That conversion movements have been markers of protest against violence and oppression of marginalized communities is something that Indian nationalism has never properly acknowledged. Thus, the violence that has marked – and continues to mark – everyday realities of marginalized groups is conveniently not discussed. Which is precisely why the recent conversion of the Vemulas should remind us of the banal and non-banal violent conditions prevailing in India and that through conversion communities attempt to better their lives.

Following this line of thought, one should also re-think about how we feel and understand the history of Christianization in Goa. That today if we find a Goan landscape dotted by whitewashed churches it is not because of a violent process of proselytization but because Christianization had provided a way out of the violence that had marred the social and political landscape of Goa. Indeed, recent historical scholarship has strongly emphasized this point.

The fact that conversion to Christianity and Islam is seen as ‘de-stabilizing’ while that to Buddhism is not seen as such, exposes the cunning logic of Indian nationalism. The logic operates on two levels. The ‘foreign’ or Abrahamic religions are assumed to be fundamentally violent. Thus, Christianity is represented as responsible for forced conversions and Islam identified as having spread through the sword. However, conversion to Buddhism is understood differently. Buddhism cast as an Indic religion – or a religious tradition emerging from India – and in many ways appropriated as a sect of Hinduism could be used to deflect the radical, anti-caste edge of that re-articulated religious tradition. Mass conversion, whether to Islam, Christianity, or Buddhism, have always been a response to pre-existing violence and oppression of the society, and often also involves a spiritual preparation. These facts are always downplayed. The case of Ambedkar’s conversion in the textbooks is quite illustrative, for it is portrayed as an aberration in an otherwise peaceful Indian society.

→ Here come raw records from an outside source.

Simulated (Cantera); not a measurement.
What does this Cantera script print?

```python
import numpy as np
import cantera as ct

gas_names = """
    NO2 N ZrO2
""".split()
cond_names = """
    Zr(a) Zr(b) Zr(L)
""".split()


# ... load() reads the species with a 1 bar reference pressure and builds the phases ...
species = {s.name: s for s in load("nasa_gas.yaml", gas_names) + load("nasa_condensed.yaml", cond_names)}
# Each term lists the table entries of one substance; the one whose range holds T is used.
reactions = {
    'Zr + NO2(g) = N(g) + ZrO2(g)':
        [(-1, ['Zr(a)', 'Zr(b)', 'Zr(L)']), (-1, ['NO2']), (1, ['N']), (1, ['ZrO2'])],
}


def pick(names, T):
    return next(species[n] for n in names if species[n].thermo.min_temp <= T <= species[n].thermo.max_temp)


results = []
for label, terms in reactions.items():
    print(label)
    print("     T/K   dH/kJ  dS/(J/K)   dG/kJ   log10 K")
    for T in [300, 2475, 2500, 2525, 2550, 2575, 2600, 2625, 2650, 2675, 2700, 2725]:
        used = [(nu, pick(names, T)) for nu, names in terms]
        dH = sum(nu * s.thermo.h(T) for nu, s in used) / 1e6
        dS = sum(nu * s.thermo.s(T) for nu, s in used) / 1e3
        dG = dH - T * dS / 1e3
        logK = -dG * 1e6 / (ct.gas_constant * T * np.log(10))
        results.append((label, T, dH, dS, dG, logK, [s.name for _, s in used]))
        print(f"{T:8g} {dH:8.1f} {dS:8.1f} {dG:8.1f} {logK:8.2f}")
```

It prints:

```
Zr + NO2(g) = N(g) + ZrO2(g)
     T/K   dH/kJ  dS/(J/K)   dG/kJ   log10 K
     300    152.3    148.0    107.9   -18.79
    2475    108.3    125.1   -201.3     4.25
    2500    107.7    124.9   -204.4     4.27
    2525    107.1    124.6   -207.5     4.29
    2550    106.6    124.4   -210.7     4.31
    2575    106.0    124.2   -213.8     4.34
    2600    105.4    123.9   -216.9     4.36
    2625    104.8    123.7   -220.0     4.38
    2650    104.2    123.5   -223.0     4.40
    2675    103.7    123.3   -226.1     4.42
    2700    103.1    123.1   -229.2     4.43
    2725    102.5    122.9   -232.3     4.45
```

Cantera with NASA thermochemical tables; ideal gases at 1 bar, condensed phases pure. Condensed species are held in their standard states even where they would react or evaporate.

Finally, detractors of the conversion of the Vemulas would predictably complain about the ‘ulterior’ political motives and how such conversions lack the necessary religiosity and spirituality fundamental to any religious practice. To them we could, perhaps, point out that religions such as Buddhism and Christianity emerged as political protests: the former against the excesses of the Brahmanical religion, and the latter against the oppression of the Roman Empire. To protest oppression is not to have ‘ulterior’ political motives, but to articulate a utopian and humane vision for the society. In the words of Raja Vemula, “From today, my mother and I will be truly free. Free from shame. Free from daily humiliation. Free from the guilt of praying to the same God in whose name our people have been tortured for centuries”.

(First published in O Heraldo, dt: 27 April, 2016)

Wednesday, April 13, 2016

SHAKY SEMANTICS? A THOUGHT ON GOAN HISTORY



Languages evolve, words are borrowed from one language to another, and as time passes by some words acquire new meanings while others are abandoned altogether. What words mean can tell us about the things that they represent. Thus, for instance, a word like ‘communidade’ can tell us not just that it represents a system of land tenure, but also indicate that this system was either created or modified through the intervention of the Portuguese. But this process of deploying semantics for understanding and explaining the larger processes of history is not easy, fraught as it is with inconsistencies that may lead us to errors.

The occasion to have these thoughts was recently provided when I came across an interesting documentary on the Goan music and dance form manddo, ‘Amchem Cantar Aum Mhuntam’, by Ruth Lobo, a graduate of the National Institute of Design, Ahmedabad. This documentary is available online (it was released on 15 September, 2015). The purpose of this article is not to review the documentary. Rather, I would like to focus on two comments that the documentary provides on the history of the origins of the manddo, in a bid to reflect how Goan history is understood in the popular domain.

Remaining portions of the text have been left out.